Hindsight to Insight


Learning from the past to propel your business into the future


The success of our businesses rely on directors making the best possible decisions. In a world that is generating more digital data than ever before it’s become more and more important to make sure that the data that we use is as reliable as possible and is also easily accessible on a timely basis. 

How do we help Directors make the best decisions?

Looking and learning from the past is possibly one of the best ways to make an insightful business decision.  We’ve learnt that  by looking at “hindsight” (previous market activity or previous business performance) you can drive the business forward. Over the years, we’ve helped many organisations take their “hindsight” and turn it into “insight” that transforms the way they do business. 

What is hindsight and insight?

Hindsight is historic data. Historic data has value and is important, but on its own it can have limited value. There’s only so much you can do with historic information.

Insight is taking your hindsight and marrying it with additional information which makes it really valuable to the point where it can transform how you do business and what the results are. 

First example:

Stop losing market share

We undertook a fascinating project where a global software company was losing market share, but they didn’t understand why. They collected a lot of data about their customers (customer feedback, customer satisfaction surveys, market “feel”, etc…). Our customer had no way of knowing how big the issue was or really what the problem was. They just knew that their sales were reducing. They had the data available to them, but they weren’t able to use it to make informed decisions. They were collecting and generating more and more data, but the insights they needed to transform their business weren’t available to them. 

We were brought in to help to turn their “hindsight” into “insight”. We worked with them to build the systems and processes they needed to really get the value out of their data. They had a great CRM, which their sales team were very diligent in collecting valuable customer feedback and responses and they also had very good financial reporting. What they didn’t have is a way of marrying these two types of data together so that they’re have some insight that could drive business decisions to transform their business. 

We were able to help them to link their sales data with CRM data, which gave them some insight into why they were winning sales and also why they were losing sales. This insight, which came from hindsight helped them to transform their business and increase their growth and success, which resulted in a very happy client!

We also helped them to implement data governance to ensure that the quality of the data that was using for decision making was maintained. 

Second example: 

What’s really happening in your supply chain?

Our customer, a global manufacturer of lubricants, was only able to forecast overall cost of goods sold at a very high level with little or no calculations to substantiate the figures presented. Two different groups of people in the organisation produced a radically different view of the future which in turn caused major lack of confidence and trust. The directors of the business were unable to make effective decisions because of differing information. 

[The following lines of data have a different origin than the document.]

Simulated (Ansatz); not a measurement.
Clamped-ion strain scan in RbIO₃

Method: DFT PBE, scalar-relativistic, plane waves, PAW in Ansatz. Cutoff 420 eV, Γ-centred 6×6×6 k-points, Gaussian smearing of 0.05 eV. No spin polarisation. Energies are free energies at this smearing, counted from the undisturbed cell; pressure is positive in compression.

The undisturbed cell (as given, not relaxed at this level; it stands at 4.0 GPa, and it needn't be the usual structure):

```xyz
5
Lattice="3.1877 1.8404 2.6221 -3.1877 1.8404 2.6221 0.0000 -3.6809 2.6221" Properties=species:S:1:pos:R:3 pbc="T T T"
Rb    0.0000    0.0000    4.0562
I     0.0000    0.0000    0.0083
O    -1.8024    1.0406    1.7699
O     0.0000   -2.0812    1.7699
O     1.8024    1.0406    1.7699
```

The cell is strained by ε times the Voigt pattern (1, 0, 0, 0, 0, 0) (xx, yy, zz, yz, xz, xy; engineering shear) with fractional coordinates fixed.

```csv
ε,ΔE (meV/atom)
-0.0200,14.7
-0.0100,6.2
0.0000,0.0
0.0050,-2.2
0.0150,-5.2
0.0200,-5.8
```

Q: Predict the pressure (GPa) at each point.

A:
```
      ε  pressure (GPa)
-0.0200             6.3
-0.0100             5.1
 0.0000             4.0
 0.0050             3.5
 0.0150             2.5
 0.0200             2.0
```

The first step in the process was to bring in the “actuals”. These were the actual sales of product (at a granular level), the costs associated with producing the products and a whole host of other data (forex rates etc), which was essentially “hindsight”.

The second step was to understand how the various factors affected the data. In essence a picture of the history of the actual cost of goods sold was created and compared with the known financials. In this particular case a “straight edge” allowed us to verify the calculations etc.

The third step was to extrapolate, based on a few assumptions, what the future would look like. This was the modelling process.

The fourth and final step was to take the model created in the previous step and create scenarios. A scenario is simply “what if this influencing factor was this instead of that”. It goes without saying that in order to get this right the previous steps should have been successfully executed.

In addition to modelling the future sales volumes and cost of goods sold the project also provided a whole host of very important data such as identifying suppliers at risk of not supplying enough raw materials under certain conditions.

By using the “hindsight” (which was the actual historic data) and applying the assumptions and other information, extremely valuable insight was generated which was used to drive business decisions and increase performance. In an age of incremental improvements, often in highly competitive environments, it is becoming increasingly important to use your data to drive those improvements in your decision making. 


If the purpose of studying hindsight is to find out what happened then companies are missing a trick. Hindsight that is not leveraged to produce insight is simply history (in more ways than one … it won’t be an acceptable business practice for long as it only tells us about the past). Companies should strive for more insight because this should form the basis for important decisions.

Both the software company and the global lubricants manufacturer gained extremely valuable insight by looking at the past (at hindsight) and using that to produce the insight that they needed to improve their business and deliver great results. They were able to increase performance and growth by using this valuable insight.

4 Steps to go from Hindsight to Insight

  1. Understand your data. What is it telling you about the past?

  2. Understand the influencing factors. This could include foreign currency rates, political events, weather, social events (eg bank holidays). What are the natural cycles. Are sales affected by season? Are sales higher on certain days of the week?

  3. Model the future (insights). This gives us a glimpse of the future.

  4. Build scenarios. E.g. What if the weather was great and there was a bank holiday. This gives us a glimpse of different versions of the future.